Today at Church, there was a lesson on talents by one of my favorite people ever, Allison, who just got called to be Relief Society president! Ahhh! So for non-members or those unfamiliar with the Church of Jesus Christ of Latter-day Saints (more Momo information overload), that is the group of women 18 and over unless you are called to help out in Primary (kids ages 3 to 12 and Nursery with 18 month to 3 year olds) or Young Women or Men's (the teenagers ages 12 to 18). I haven't ever been a huge fan of Relief Society after graduating to the family ward, and in fact always missed the friendships, lessons, and girls from the old Singles Ward days where I never felt like the only convert. But boy was Relief Society amazing today, especially with Allison teaching.

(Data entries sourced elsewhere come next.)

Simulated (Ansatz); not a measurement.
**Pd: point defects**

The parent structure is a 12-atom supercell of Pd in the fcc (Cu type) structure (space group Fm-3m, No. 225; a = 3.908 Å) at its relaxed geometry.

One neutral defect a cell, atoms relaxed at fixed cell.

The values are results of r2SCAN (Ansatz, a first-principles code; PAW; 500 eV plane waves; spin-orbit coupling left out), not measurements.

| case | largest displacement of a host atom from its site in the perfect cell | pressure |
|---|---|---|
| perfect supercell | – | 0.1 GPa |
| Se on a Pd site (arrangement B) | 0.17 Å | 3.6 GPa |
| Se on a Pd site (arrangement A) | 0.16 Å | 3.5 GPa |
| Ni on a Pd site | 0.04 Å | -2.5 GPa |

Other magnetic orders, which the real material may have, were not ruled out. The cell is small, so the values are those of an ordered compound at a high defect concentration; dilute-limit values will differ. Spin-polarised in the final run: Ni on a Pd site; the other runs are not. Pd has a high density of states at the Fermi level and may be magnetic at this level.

She is such a sweet and lovely lady, one who I have gotten to know quite well despite the different places in life we are (she's got two teenage girls and I'm just starting), and though it'd be really fun to run off to play dates with all the other cool moms, the reality is I'm often stuck at home working or out running errands, so realizing I know Allison and can count her as one of my closest friends here in South Pasadena (despite her probably not saying the same) feels really good. I've found myself hanging out with her and talking, not aware of the time that's passed, and I am guilty of having thought, on more than one occasion, how unfortunate it is that we're not closer in place of life so that we could be closer. I really am going to miss her and am so excited for this new and very busy calling of Relief Society President, especially since I've witnessed firsthand how much work it can be with my mother-in-law being called right when Jordan was born and my sister-in-law being called to be Young Women's President around that same time too. It's. a. LOT. of. work.
I digress. Allison's lesson today was on the Parable of the Talents (summarized quickly the Lord gives three different people talents in quantities of five, two, and one. The person with five doubles his talents, the same with two.... while one buries it and the Lord is not pleased with the latter). I love this Parable as it always get me thinking I should work on my own skillsets, no matter how little they may be in comparison to others (as in I'm the two talents receiving person but I should still double it because four is better than two though still little compared to the five who is now ten). The lesson also got me thinking about my own lack of talent and how I should capitalize and derive the most value I can out of those crappy talents by working on them. As much as I may feign dislike for cooking, it is somewhat enjoyable and I am definitely better than I was pre-marriage (though probably not accounting for much being I only knew how to make salads, sandwiches, and tell you which frozen food from Trader Joe's were the best).
A lot of times, talents are ones we don't think much of. Allison asked us during her lesson today, "how many good listeners do you know?" Nobody responded and she continued with, "not many, because how hard is it not to speak up when talking to someone?" and I laughed, thinking - yeah, guilty as charged. I'd like to be a better listener, maybe by first shutting up and focusing on what others have to say instead of hearing my own voice babble on and on. I also find it extremely hard not to want to be just as crafty and cute as everyone else in the blogosphere or on facebook. In fact, I do often have to remind myself that not throwing Jordan a cute first birthday party was a decision I made with Andy's support for both financial and logistical reasons, ones that I am still very happy with, except that is not apparent when I see all the ridiculously cute parties other moms have thrown for their first childs. Fail. Especially when my inherent competitive nature screams at me, you could have done that too you slothful sad excuse of a mother.
And then there are husbands who remind you of the talents you do have but don't seem to recognize. So I'm a lousy listener (am working on it), am a lousy do cute stuff for my kid (am also working on it), and am not as good of a cook as anyone else in my family (including my brother)... at least I know all the shortcuts in excel on a PC and a mac and how to wrap text, create filters, vlookup, and pivot tables (I think...). I didn't think that was much but apparently, it impresses my husband oodles.
I don't think Heavenly Father cares what we can't do. He only care that we use what we were given and double that. It might not be a lot compared to others, but the Parable didn't say the ten talented person was loved more compared to the four talented one. If only I could remember that.
2 comments:
I think it's great you didn't go "all out" for Jordan's birthday. I often think it's ridiculous how extreme people are when it comes to parties, especially when their kid is so young and doesn't even care!
You can add "good writer/blogger" to your list of talents. It's one I'd like to claim for my own, but it's pretty hopeless right now.